100 for 2000 – #51. Ben Folds – Songs For Silverman

To end another wonderful decade of great music, I’m going to write about ten albums from each of the last ten years, that are either great, or hold some sort of personal significance. A musical kiss off to 00s.

2005 – #1. Ben Folds – Songs For Silverman
(Sony)

I adore this Songs For Silverman, beyond all sense. It’s by no means the best album Ben Folds has put his name to. Yet, it is miles away my favourite. I would not recommend anyone start with Ben folds on this record. Yet I love it. It feels like it’s made for me. I fell in love with this album in 2005 and have carried it with me closely ever since. Several of the songs on here are the highest played songs on my iPod!

Not that I wouldn’t have bought this album anyway, as I am a big fan of Folds, but this album came with no expectations from me. I had heard there’s a new record coming out. I had heard the single (Landed) and thought it was pretty nice. But at the time I was listening to A LOT of adult pop. I was utterly obsessed with Paul Simon’s solo work. I loved Simon’s reserved character, and how he let the songs speak without putting on a passionate voice or demeanor (the opposite of the tortured artist schtick of Ryan Adams).

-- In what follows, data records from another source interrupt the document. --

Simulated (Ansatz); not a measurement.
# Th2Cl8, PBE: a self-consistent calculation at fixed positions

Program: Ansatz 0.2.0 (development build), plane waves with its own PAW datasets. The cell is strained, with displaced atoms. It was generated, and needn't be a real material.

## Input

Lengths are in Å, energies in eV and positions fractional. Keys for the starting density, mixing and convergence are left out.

So in 2005, I listened to this record, those early Paul Simon records and that year’s Aimee Mann record (will be talked about later). And they all share that trait. No show-boating. Which is big for Folds, because high energy and humour are two things that helped make his career. His last hit had been Rockin’ the Suburbs.

That no showboating, unsentimental feel of this record pretty much summed up those years for me as well. I was getting over things, and moving on. A lot of the fire I had in my early 20s were going out. But it also meant I stopped feeling bad about some stuff. And feeling bad about things is not something that happens on this record.

The characters that populate the songs on this album have it hard, but Folds is offering them little comfort or empathy. The from the old man in Bastard to the young couple in You To Thank, Folds gives you their story, the inevitable ending and leaves it at that. And if you are to look at these characters as part of Folds himself (dangerous ground, I know), then he is playing both the has-been and the young naive fool in a doomed relationship.

It was not until years later that Folds said that this was a break-up album, as he divorced his wife after this album. But it’s actually one step more – it’s a moving on album. Give Judy My Notice, the centerpiece heart of the record, is simply that – a guy saying to his girl that he’s not going to be around anymore.

It all ends in a glorious, laid back, mid tempo climax of my three favourite Ben Folds songs ever. I have listened to these three songs many, many times.

Sentimental Guy, third last on the album, is another goodbye song – but Folds is looking back at the past and wonders why he doesn’t miss it more. Brilliant, subtle, songwriter-y images flood the song, and the melody lifts at the end… god it’s great. My fave of the three.

Time, the second last track on the album is regretful but damning. A song to an ex-lover, giving them the blessing to crucify your memory, both in her head and to her friends. But how they both know it’s not the whole truth. It’s up there with the great fuck yous of early Bob Dylan, but done in a more gentlemanly manner, and with a killer piano hook.

Finally, Prison Food. There is much less going on here lyrically, but it’s a hypnotic rush. It’s got a huge Floyd like middle bit that rushed through like a plane engine of harmonies. It’s some mumbo jumbo about walking the earth and being alone. It certainly sounds like a big existential point, and it’s the right way to end such a personal record.

But there are other songs apart from the relationships and characters. Gracie, the lightest moment on the record, is written for his daughter. Yet, compared with other pop treats in this man’s catalogue, it’s incredibly spare. Then there’s Late, a tribute to the late Elliott Smith. Even Fold’s take on that is down to earth and drama-less.

I mean, for fuck’s sake. How many other albums can you think of that has a black and white cover? That’s the mood we are working in.

I love the other songs I haven’t mentioned but that would just be listing, wouldn’t it? But I do have to say, the music and production are typically awesome. Folds has lost none of his melodic gifts. His songs are just as interesting and well built as always. It certainly beats the college rock shine of his last record.

So what so great about a musician keeping his emotions in check? I don’t know. I know it’s not a popular view. But sometimes I don’t want drama. As much as I love Thunder Road, I realise I’m not the guy in that song. But I feel like I’m the people on this record, and these kinds of records. It’s like, sometimes I just want to watch something that’s two people I can relate to talking to eachother for a long time. Put the spaceships away.

These are every day songs. To paraphrase a friend, these songs are like those reliable socks. Not flashy, but they are well made and you get something out of them in ordinary situations. I still look for records like these, because I can always do with more socks.